If your buddies suggest things to do to cheer you up, like a night out on the town, before you feel completely ready, try and put on a brave face and go with it, unless you really just can’t face it. Act as if you’re having a good time for their sake. You never know, you just might enjoy it and it beats sitting around thinking gloomy thoughts. If it’s a complete disaster, at least you tried. Your friends will respect you for not wallowing in misery too long and trying to be positive.
Write It Down
Try writing down all your thoughts and feelings as an outlet for your emotions. It can offer a sense of relief to get it all down on paper and say exactly what you want to say without having to tell any other human being. You can even write a letter to your ex (one you will never send) and that can help you put your side of the story especially if you feel you never had a chance to say what you wanted to say when you broke up. Once you have written and had your say, tear the paper into tiny pieces or put it on the fire.
Remember The Bad
Make a list of the bad things about your relationship or your guy. (If there were none, you are truly delusional or you didn’t have a real relationship!) Keep adding to it over the days until you have a nice long list. Whenever you start thinking about your relationship through rose colored glasses and remembering what you are missing out on, read your list.
Remember The Good
Once you’re feeling a little stronger, it should be possible to think back on your relationship with a bit more of a balanced view and remember the positive things about your time with him, without it being painful. If you are far from that stage at the moment, just remember not to tell yourself a story about how you wasted x months or years of your life. You didn’t. You surely had some good times together if you regret the end of your relationship, and all experience is valuable even if it’s just that you know what not to do again!
Avoid The Rebound
Because your self esteem has been damaged, you’ll be open to all sorts of flattery from inappropriate men including the kind that want to make you the latest notch on their bed post. Mix flattery with alcohol (see below) and it’s a recipe for regret the next day. And your self esteem will not be helped by sleeping with a string of guys who don’t care for you (or even one). It’s only confident women feeling at the top of their game that can pull that off without feeling more wretched than before they started.
Don’t Get Drunk
Alcohol might dull the pain temporarily but you are going to feel worse than ever when it wears off, if you have too much. You are also likely to do things you regret under the influence of drink, including calling your ex and acting like a deranged woman, or having rebound sex that you swore you wouldn’t. Don’t do it. Avoid drugs for the same reason. Don’t add the misery of shame to the misery of the breakup.

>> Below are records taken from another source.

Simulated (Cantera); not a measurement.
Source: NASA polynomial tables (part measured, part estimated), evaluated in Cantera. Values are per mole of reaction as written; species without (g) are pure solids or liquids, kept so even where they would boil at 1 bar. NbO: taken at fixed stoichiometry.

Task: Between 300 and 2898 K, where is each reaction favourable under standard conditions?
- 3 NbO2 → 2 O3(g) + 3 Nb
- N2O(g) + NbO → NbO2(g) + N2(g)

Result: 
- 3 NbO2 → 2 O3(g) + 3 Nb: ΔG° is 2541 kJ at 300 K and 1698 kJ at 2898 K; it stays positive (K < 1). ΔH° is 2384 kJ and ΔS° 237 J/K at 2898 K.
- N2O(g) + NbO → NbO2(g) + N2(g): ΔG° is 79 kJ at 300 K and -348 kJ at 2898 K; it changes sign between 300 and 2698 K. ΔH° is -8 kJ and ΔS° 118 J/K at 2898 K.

Don’t Try To Make Him Jealous
Using someone else to make your guy jealous is so not cool. Would you like some guy to use you to make his ex jealous? I thought not. Just because you had your heart broken does not mean you have to act heartless. Finding someone else you DO care about is fine, but by that stage you probably won’t care too much about making your ex eat his heart out!
Get Out And Move
Moping around at home in your pjs, stuffing your face with ice cream is a recipe for feeling like hell. No matter how bad you feel, fresh air and exercise will make you feel better. Once you get outside, you’ll see that the world has not stopped turning, even if you feel like it has. If you can hack it, go out for a run and the endorphins in your system will give your brain a boost.
Get A New Look
A breakup is often a great place to start working on a new look – at least once you stop bawling your eyes out. Any exercise you do will help improve your mood (see above) and give you a great new shape. An updated hair style or a makeover from an expert makeup artist can have you seeing yourself in a new light. Even when you’re feeling down, make the effort to wear clothes that you know look good on you. This is not the time for baggy sweats and stained sweaters – at least not after the first week of wallowing.
Start caring for yourself to help make yourself believe that you are worth caring for. You are! It’s time for extreme pampering, whether you take the do it yourself route or get yourself off to a spa for the day. Long soaks in the bath with aromatic oils, soothing lotions, face masks and massage are all a great tonic for feeling down. And while you’re about it, don’t neglect the little beauty tasks like shaving your legs that make such a difference to your looks. By caring for yourself and making yourself the best you can be, you are giving a boost to your self esteem. You may not be ready for the dating pool yet, but it will make you feel better to look like you are.
Throw Yourself Into Work Or Hobby
One thing about relationships is that they take time – time for dating, time for doing things with your guy. That can leave a huge gap in your life after the break up that can leave you lonely and twiddling your thumbs. You may wonder what to do now in the evenings and weekends when your friends are busy with their families and boyfriends. After the initial grieving period, don’t continue to fill the gap with thinking about him and wishing you were back in a relationship. Do something worthwhile. Take a class. Volunteer. Throw yourself into your job. Take some qualifications. Start a new hobby. Plant a garden. Anything you had an inkling to do in the past, you suddenly have time for. Make the most of it!
All the money you would have spent on dates with and gifts for your ex, should be redirected right away on treats for you. Enjoy your new shoes (or whatever you choose – I vote shoes)!
If you have to move because of your breakup, make your new surroundings as cheerful and as comfortable as you can. At least you will have no reminders of him there (provided you lock away those photos etc!) If you are still in the same place, no doubt your home is a mess after weeks of wallowing. As soon as you can face it, have a thorough spring clean and get your place looking and feeling good again ready for a fresh start for you.
Don’t Go Back
If he gets in touch and wants to see you again, after you are just getting over him – beware. Who knows what little game he has going on there. What has actually changed since you broke up? Are you a different person? Is he? I don’t think so.
Chances are (if you felt the breakup deeply) he misses being adored and wants more of that to feed his ego, but usually it’s because he misses the sex.
Just remember, if he dumped you for another girl, he is the kind of guy who would do that again. Do you want that kind of guy? How desperate is he to see you again. If he truly realizes he has made a mistake, he will be desperate. If he’s not desperate, don’t bother having your heart broken again.
This advice will probably fall on deaf ears. You’ll see him again for old times sake – and you’ll be back at square one. We’ve all been there too! I just thought I’d mention it in case you are having a sensible, grown up day when he gets in touch, and you can dig the thought out of your brain that ex sex is a bad idea.
What about you? Are you going through a bad break up and wondering if you’ll ever feel good again? Or have you gone through one in the past? Do you have any tips to share to get over someone?